As Iran’s capacity to project influence through Iraq, Syria, and the Levant comes under sustained military pressure, Turkey finds itself elevated by default as the most capable non-Arab Muslim power adjacent to multiple strategic theatres simultaneously, spanning the Levant, the Caucasus, the Eastern Mediterranean, and the Horn of Africa. This shift in Turkey’s relative weight does not require Ankara to take any particular action; it is a consequence of one regional pole being struck while Turkey’s geography, NATO membership, and military capability remain intact.
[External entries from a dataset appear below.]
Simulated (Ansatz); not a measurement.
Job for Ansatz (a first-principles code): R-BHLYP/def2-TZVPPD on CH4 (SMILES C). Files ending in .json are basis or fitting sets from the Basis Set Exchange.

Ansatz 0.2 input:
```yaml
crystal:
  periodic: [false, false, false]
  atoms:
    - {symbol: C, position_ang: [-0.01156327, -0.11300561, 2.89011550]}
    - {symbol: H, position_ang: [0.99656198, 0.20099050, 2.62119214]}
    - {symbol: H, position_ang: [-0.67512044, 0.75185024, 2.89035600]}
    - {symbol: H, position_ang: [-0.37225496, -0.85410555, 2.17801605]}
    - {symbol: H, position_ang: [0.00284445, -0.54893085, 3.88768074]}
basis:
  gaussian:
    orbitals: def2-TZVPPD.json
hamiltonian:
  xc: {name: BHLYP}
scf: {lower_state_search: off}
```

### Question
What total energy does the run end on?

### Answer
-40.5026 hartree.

Former Israeli Prime Minister Naftali Bennett recognized this dynamic explicitly when he declared at the Conference of Presidents of Major American Jewish Organizations in February 2026 that “Turkey is the new Iran,” warning that “Erdogan is sophisticated, dangerous, and he seeks to encircle Israel.” Bennett also accused Turkey of “nourishing the Islamic Brotherhood monster,” drawing a direct parallel to Iran’s support for armed proxies across the region, and raising the prospect of a Sunni axis anchored by Turkey and nuclear-armed Pakistan that could pose a challenge the Iran-led Shia axis never managed at the same level of international integration.
Moreover, Israel’s concerns are not purely rhetorical. Turkey maintains a significant military presence in Somalia and Libya, and has thousands of troops embedded in northern Syria following the fall of Bashar al-Assad. Its Blue Homeland maritime doctrine asserts expansive claims across the Eastern Mediterranean, directly challenging Israeli-backed energy corridors that Tel Aviv views as strategic lifelines to Europe. Israel, in turn, has deepened defence agreements with Greece, Cyprus, and India, moves that Ankara reads as deliberate encirclement from the north and east. Both states are reacting to the other’s positioning, and both are making the other’s fears more justified in the process, a textbook security dilemma in which defensive moves are indistinguishable from offensive ones.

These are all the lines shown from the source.